A man on trial for fraudulent bankruptcy opened fire in a courthouse in Milan in northern Italy on Thursday, killing his lawyer, co-defendant and a judge before being arrested by police after fleeing the scene.
“Now he’s being held in a Carabinieri military police barracks,” Interior Minister Angelino Alfano said.
As the shots rang out, court employees barricaded themselves inside their offices and took cover under their desks as police hunted for the gunman in the fortress-like courthouse. Eventually, the employees trickled out, women first, followed by the men who had their court ID cards checked.
Prosecutor Edmondo Bruti Liberati said the gunman first fired on his lawyer and co-defendant, killing both and seriously injuring a second co-defendant.
Afterwards, he “walked through the building, going down a floor, and killed the judge”, Bruti Liberati said.
He said it was not clear whether there was any relationship between the gunman and the judge.
He identified the slain judge as Fernando Ciampi, who worked in the civil section of bankruptcy court. The ANSA news agency identified the gunman as Claudio Giardiello.
The sound of shots ringing out had caused panic, lawyer Marcello Ilia, who was in the courthouse when the shooting began, said.
“All of a sudden we heard at least three or four shots,” he said.
“We tried to find out what was going on. There were suddenly lots of police officers who told us not to leave the room, they shut us in.

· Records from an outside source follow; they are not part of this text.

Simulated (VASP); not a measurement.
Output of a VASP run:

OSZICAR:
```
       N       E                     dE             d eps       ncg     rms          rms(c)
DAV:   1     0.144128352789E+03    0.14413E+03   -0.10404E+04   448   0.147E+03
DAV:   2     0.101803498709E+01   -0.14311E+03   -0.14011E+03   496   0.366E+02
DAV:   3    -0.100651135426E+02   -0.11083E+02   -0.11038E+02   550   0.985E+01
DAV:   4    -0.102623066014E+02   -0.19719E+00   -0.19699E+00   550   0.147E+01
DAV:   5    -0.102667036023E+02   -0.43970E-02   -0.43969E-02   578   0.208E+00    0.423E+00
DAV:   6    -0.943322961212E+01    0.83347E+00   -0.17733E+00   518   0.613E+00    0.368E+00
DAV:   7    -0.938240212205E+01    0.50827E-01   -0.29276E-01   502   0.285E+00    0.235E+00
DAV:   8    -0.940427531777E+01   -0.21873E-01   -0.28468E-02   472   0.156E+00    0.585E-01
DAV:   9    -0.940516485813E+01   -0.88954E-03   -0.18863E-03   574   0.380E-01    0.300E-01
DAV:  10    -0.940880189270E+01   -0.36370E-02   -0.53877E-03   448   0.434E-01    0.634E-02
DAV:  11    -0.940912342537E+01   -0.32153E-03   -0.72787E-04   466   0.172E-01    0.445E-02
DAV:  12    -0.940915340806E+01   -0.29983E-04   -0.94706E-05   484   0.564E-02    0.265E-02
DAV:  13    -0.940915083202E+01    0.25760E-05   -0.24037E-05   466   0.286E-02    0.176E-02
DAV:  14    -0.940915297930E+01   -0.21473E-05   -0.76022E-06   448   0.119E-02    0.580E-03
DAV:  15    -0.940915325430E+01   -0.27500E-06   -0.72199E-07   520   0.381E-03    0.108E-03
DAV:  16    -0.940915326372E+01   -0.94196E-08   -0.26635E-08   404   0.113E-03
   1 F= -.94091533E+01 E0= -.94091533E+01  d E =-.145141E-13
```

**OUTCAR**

“After a few minutes we came out. They told us someone in a suit and tie was armed and at large in the court,” he said.
The Palace of Justice is in the historic centre in Milan, only a few streets away from the city’s cathedral and shopping district.
The shooting immediately raised questions about how the man gained entrance to the courthouse. The courthouse has metal detectors at the four main entrances, but lawyers and courthouse employees with official IDs are regularly waved through without the additional security screen.
Employees who exited the building after the shooting suggested that the gunman could easily have gained entrance without passing through the metal detector by entering with his lawyer.